Do you guys like or dislike feedback in amplifiers?

I know it is a question that . . . . -_- sigh

But still, what do you think?

I think we can't live without feedback, so what is ur feedback?


Ah, well, erm...we seem to like arguing about it, anyway.

Firstly, on the definition of feedback. Every real dynamic system
contains feedback in the sense of regulation due to load, or dynamic
equilibrium. This sense is trivial for our purposes.
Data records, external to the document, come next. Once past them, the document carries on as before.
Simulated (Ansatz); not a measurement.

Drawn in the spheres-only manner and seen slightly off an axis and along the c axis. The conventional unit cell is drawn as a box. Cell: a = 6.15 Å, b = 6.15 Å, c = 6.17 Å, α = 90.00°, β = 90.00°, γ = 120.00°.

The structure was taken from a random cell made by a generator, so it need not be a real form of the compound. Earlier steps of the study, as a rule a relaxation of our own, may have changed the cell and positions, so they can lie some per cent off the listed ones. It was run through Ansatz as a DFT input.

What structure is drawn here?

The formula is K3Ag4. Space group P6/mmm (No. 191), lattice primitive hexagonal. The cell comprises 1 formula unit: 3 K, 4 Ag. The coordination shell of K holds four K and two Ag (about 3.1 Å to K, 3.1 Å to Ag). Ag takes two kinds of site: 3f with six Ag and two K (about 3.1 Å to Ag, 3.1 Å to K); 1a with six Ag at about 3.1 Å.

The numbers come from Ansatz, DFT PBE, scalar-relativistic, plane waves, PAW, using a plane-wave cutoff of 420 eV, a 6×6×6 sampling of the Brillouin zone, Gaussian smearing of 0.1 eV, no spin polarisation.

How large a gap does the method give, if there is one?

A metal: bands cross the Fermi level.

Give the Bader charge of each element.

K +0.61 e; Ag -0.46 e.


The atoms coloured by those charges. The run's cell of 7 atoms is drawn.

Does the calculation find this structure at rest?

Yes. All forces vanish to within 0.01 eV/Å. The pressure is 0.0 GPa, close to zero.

Engineers have a particular meaning, however, which comes from and is
precisely defined by control system theory. One part of this
definition is the "canonical system diagram", which represents a
system as a forward function, whose output is summed with (or
subtracted from) the system input, and whose input is that sum. There
is no function in the feedback path. The implication is that the
forward and feedback paths must be separate and distinct. If there is
in reality only one path from input to output, then the analysis
becomes trivial, and there is no point in considering it as a system
with feedback.

Feedback in the trivial sense cannot be a bad thing because it is in
everything. Hence if it is bad, there is no such thing as good, in
which case bad becomes as trivial as the feedback: it doesn't exist.

Feedback in the engineering sense is a bad thing, IMHO. Often,
however, it is less bad than its absence in a particular real circuit.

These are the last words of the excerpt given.